The Irish Times view on Nigeria’s election: a lacklustre choice

Nigeria will end up with another uninspiring head of state at a moment when it badly needs courageous leadership and some fresh thinking

In all likelihood, then, Nigeria will end up with another uninspiring head of state at a moment when it badly needs energetic, courageous leadership and some fresh thinking. Photograph: Luis Tato/ AFP/Getty Images
In all likelihood, then, Nigeria will end up with another uninspiring head of state at a moment when it badly needs energetic, courageous leadership and some fresh thinking. Photograph: Luis Tato/ AFP/Getty Images

Nigeria’s 84 million voters face a lacklustre choice when they go to the polls to elect a president this weekend. The incumbent, 76-year-old former military strongman Muhammadu Buhari, came to power promising to do three things: revive the economy, improve security and crack down on corruption. Four years on, progress has been scant on each.

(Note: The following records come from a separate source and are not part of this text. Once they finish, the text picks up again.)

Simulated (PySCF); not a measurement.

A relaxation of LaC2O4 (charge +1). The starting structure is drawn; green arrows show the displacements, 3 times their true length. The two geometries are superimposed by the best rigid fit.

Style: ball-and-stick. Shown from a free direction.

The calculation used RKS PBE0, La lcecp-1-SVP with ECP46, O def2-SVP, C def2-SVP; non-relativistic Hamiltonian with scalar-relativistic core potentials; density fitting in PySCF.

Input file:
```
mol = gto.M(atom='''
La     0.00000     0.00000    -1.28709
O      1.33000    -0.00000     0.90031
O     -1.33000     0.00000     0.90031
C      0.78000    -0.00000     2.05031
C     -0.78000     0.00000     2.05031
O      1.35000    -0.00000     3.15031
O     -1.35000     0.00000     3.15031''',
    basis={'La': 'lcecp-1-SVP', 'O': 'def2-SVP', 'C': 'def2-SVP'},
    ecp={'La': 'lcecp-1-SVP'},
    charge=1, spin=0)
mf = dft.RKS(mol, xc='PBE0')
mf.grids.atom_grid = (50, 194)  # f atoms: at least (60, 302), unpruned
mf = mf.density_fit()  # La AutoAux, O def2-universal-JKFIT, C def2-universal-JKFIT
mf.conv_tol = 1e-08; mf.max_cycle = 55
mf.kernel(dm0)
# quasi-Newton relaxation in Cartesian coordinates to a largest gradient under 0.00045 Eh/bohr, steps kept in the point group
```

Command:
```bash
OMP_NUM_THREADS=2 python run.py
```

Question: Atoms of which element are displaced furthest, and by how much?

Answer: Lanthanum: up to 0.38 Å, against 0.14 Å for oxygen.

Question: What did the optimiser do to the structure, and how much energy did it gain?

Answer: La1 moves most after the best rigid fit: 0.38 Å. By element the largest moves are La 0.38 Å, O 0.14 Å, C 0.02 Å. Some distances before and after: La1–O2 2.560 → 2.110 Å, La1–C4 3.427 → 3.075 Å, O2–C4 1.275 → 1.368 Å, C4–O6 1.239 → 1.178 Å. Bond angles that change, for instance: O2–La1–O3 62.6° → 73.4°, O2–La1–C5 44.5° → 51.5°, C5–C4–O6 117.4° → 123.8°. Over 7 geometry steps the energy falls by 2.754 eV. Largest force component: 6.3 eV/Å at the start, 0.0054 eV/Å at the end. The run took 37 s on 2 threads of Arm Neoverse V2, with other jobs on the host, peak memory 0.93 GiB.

Buhari did mount an anti-corruption campaign, but critics claim it was used largely to crush his enemies, while Transparency International sees no signs graft is on the wane. On Buhari’s watch, unemployment has risen from 8 per cent to 23 per cent, and Nigerians have become poorer. Low oil prices were out of his control, but Buhari’s indecisive response – his nickname, earned during his first term, is Baba Go Slow – compounded the ensuing currency crisis. His record on security is no better. Buhari won election in 2015 pledging to end the war with the Islamist insurgent group Boko Haram. Today, Boko Haram is gaining ground in the north.

Buhari’s strongest challenger is 72-year-old Atiku Abubakar, a tycoon and former vice-president whom the US refused for years to grant a visa because of corruption allegations against him (Abubakar denied the allegations). Apart from a Thatcherite agenda for sweeping privatisations, it’s not at all clear what he stands for.

In all likelihood, then, Nigeria will end up with another uninspiring head of state at a moment when it badly needs energetic, courageous leadership and some fresh thinking. But an even bigger concern is that the election could descend into violence. Democracy is barely consolidated in Africa's most populous country, where military rule ended only in 1999. Buhari's decision last week to suspend the chief justice augurs badly; the judge would have presided in any election dispute. Both sides complain of intimidation and vote-buying. A contested result followed by the type of unrest that killed 800 people in 2011 would threaten Nigeria's young democracy and destabilise the region. No wonder many Nigerians will be more anxious than hopeful when they cast their votes.